Whether you’re kicking off a new project or mapping out milestones, understanding your stakeholders can impact your success. FigJam’s stakeholder onion diagram template helps you see where everyone stands before you start up.
Organize your stakeholders by rungs of influence on FigJam’s collaborative template.
Make sense of your stakeholders’ varying levels of interest and influence on an intuitive onion chart.
Identify: From investors to target users,pin down exactly who your stakeholders are to determine what they need.
Relate: Understand how your stakeholders interact with one another to build bridges between departments and disciplines.
Stratify: Categorize the level of direct influence your stakeholders have over your organization or product, top to bottom.
FigJam’s digital design tools give every person on your team diagramming superpowers. Streamline and simplify your project planning process with the help of integrated widgets like Badge and Teams. With a collaborative template, you can bring your stakeholders onto the diagram and onto the drawing board.
The closer you look at your stakeholders, the more support you’ll find. FigJam diagram templates make zooming in easier than ever.
An onion diagram is an analytical tool that helps organizations determine who their stakeholders are and how each stakeholder role interacts with the organization. It is formatted with a core process or product at the center, surrounded by layers of stakeholders. The stakeholders who have the most direct influence over the core process or product sit in the first layer, with the level of influence decreasing in each subsequent layer.
The most efficient way to make an onion diagram is to use FigJam’s stakeholder diagram template. FigJam’s design tools take care of the formatting and drawing for you, so you can focus on specifying your stakeholders and figuring out where they fit.
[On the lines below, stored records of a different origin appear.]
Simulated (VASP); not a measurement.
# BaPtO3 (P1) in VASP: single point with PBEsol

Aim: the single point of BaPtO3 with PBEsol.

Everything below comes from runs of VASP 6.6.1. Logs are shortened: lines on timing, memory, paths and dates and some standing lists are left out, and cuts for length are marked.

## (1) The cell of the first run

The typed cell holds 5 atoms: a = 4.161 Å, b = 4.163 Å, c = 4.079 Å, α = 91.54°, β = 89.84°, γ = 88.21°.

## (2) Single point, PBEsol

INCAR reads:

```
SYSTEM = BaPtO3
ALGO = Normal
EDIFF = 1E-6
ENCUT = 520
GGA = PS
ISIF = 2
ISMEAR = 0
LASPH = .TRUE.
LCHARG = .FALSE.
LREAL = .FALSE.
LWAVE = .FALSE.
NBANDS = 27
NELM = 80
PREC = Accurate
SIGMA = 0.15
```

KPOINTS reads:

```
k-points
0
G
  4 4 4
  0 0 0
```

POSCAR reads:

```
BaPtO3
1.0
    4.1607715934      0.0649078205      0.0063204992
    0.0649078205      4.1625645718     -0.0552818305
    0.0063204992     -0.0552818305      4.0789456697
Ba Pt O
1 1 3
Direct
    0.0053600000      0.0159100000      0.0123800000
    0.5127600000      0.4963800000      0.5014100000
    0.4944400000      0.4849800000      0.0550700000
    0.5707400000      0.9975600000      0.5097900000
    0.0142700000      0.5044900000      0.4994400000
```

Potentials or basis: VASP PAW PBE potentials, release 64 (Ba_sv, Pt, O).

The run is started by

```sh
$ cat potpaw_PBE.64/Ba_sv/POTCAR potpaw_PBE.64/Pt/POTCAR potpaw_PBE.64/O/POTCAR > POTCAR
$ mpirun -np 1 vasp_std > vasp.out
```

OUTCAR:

Start placing stakeholders at the center of your onion diagram template and work outward. Once you’ve finished four to five layers of stakeholders surrounding the core, you have the option to add lines between stakeholders to define how they relate.
It’s a good idea to collaborate on your onion chart with team members to ensure that your information is accurate and to strengthen bonds across your entire organization.
An onion diagram is used to gain a deeper understanding of an organization’s stakeholders. With insight from an onion diagram, stakeholders can see how they might support an initiative.
But that’s not all. With some clarity from an onion chart, project managers can anticipate how certain stakeholders might react to an update, determine who to turn to for help with a venture, and tailor communication to fit varying layers of influence.